Summary of Talk
For Our Changing Oceans Conference
Economic Impacts of Sea Level Rise to Select California Coastal Areas
Philip King PhD
The California coast is at risk to storm surges and erosion processes and these processes are exacerbated by sea level rise, threatening valuable infrastructure, ecosystems and recreational, particularly in or near major cities. Policymakers will be charged with making critical adaptation decisions (e.g., armor the coast, nourish shorelines, abandon and relocate infrastructure) to limit the impacts of a changing climate; the cost of adaptation, while expensive, may be less costly than doing nothing.
Past planning-level studies assessing the economic costs of sea-level rise are primarily “macro” in form—they rely on highly aggregated data sets forfeiting precision. While macro-scale damage assessments provide valuable information for regional, state and national policymakers, such studies fail to provide local jurisdictions with a clear understanding of site-specific risks. This study aims to evaluate the economic costs of sea-level rise on a more disaggregated, “micro” level than most previous studies of sea level rise. Geographical Information Systems (GIS) and supplemental economic and statistical modeling software were the primary analysis tools used to identify and calculate economic losses in the study areas. We estimate economic losses in 2050 and 2100, examining three sea-level rise scenarios: 1.0 m, 1.4 m, and 2.0 m of mean sea-level rise by 2100. Estimated losses include: inundation to structures, upland erosion and shoreline erosion including loss of beach recreation and ecosystem services.

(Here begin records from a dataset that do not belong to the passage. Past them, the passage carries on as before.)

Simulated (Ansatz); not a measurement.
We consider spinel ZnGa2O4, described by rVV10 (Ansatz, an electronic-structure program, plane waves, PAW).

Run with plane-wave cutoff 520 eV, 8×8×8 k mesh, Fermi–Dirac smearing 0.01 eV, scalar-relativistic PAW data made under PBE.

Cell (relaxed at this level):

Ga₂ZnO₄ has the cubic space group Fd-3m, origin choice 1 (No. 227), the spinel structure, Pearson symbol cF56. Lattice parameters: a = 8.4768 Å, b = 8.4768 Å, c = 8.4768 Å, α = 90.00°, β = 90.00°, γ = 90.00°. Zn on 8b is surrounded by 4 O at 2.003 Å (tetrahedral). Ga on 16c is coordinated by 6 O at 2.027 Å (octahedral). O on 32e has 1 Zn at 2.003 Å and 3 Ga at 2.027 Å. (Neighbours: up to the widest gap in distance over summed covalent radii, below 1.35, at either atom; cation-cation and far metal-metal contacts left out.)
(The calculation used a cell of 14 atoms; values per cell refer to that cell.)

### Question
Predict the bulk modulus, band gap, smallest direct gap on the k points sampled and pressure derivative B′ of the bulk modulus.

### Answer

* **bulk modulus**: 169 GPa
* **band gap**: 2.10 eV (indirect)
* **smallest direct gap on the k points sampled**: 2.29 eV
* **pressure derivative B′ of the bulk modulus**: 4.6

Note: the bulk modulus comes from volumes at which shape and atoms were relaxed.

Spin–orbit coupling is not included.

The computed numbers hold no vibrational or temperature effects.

The study focused on six sites in California. My talk will present detailed results from two urban sites: Ocean Beach, San Francisco and Venice Beach, Los Angeles. Conservative estimates of economic losses due to additional sea level rise at the two sites are in the range of $500 to $600 million. These results are intended to increase the relevance of coastal economic impact studies to local planners and policymakers.